LEAN, Just-in-time recruiting!



Thoughts from the road!

Over the last few weeks, I have had the opportunity to participate in numerous industry events allowing me to talk “shop” with many talented staffing professionals.

 As always, these events allow me to learn from others and provide me time to incubate thoughts/ideas that often turn into future strategies. 

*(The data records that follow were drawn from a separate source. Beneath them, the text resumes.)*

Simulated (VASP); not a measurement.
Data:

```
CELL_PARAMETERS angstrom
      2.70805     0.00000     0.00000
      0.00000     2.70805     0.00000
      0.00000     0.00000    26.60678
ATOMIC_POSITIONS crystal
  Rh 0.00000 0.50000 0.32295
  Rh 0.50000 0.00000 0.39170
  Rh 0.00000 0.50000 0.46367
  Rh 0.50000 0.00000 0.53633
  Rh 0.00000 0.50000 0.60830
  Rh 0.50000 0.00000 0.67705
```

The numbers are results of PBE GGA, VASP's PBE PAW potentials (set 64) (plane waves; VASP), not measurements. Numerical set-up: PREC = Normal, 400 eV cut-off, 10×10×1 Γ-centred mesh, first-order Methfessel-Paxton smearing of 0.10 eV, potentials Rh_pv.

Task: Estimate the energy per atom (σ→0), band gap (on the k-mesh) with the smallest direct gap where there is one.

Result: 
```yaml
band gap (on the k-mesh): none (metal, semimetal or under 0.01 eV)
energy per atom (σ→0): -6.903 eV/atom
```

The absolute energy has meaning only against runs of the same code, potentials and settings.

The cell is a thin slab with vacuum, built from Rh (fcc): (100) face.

 Some interesting thoughts/ideas from my travels:

  • Ideally, I think most would agree that hiring people based on competencies (versus skills) will drive better hiring decisions. Unfortunately, because it is not easy to assess someone’s competencies, we most often hire based on skills.  With internal candidates, we should have a more accurate understanding of past performance, candidate competencies, etc. allowing us truly to focus the hiring decision based more on competencies versus skills.
  • Probably only 5 to 20% of all hires need some type of direct sourcing activity. Do you understand the positions that will NOT be filled by active/internal candidates before you dedicate time, money, and resources on active/internal strategies that take precious time away from direct sourcing activities?
  • Shally Steckerl challenged the thought that one’s internal website is a “source of hire” – rather, it is a destination.  Think about it.  Most often candidates search for jobs via ‘google searches’, job boards, sites like www.simplyhired.com or www.indeed.com, SEO/SEM, social networking, advertising, etc. If one source of hires is your website, you probably do not truly understand how your candidates ‘found’ your opportunities. 
  • For those of you that have multiple license agreements with large job boards, how many of your recruiters actually use them on a regular basis?  Many companies have saved money by cutting back on licenses!
  • David Lord had some interesting statistics on retained executive search firms. 
    • The submitted candidate to hire ratio for retained search firms was 6.5 to 1 in 07 and 5.2 to 1 in 08.  Is this more efficient than your internal team?
    • 4 out of 10 retained executive searches fail!  WOW!   
  • While most executives see recruiting as “essential”, do they really perceive it to be strategic to their organization? One way to shift their thoughts is to answer the question, “How does recruiting solve corporate problems?”
  • Here’s an idea – Create an annual report for your 2009 recruitment activity/ performance. Present the report to CXX level.
  • To truly create an effective Talent Relationship Program, you need to get hiring managers involved with the ‘relationship management’ activity.
  • If your sourcing team does an effective job of identifying/sourcing quality talent for key job families over time, your sourcing team will spend less time “identifying” talent and more time developing relationships with the talent found!   
  • Create questions to ask your hiring managers:
    • What positions are most critical for changing the market value of our company?
    • What positions are less critical and really only need good people?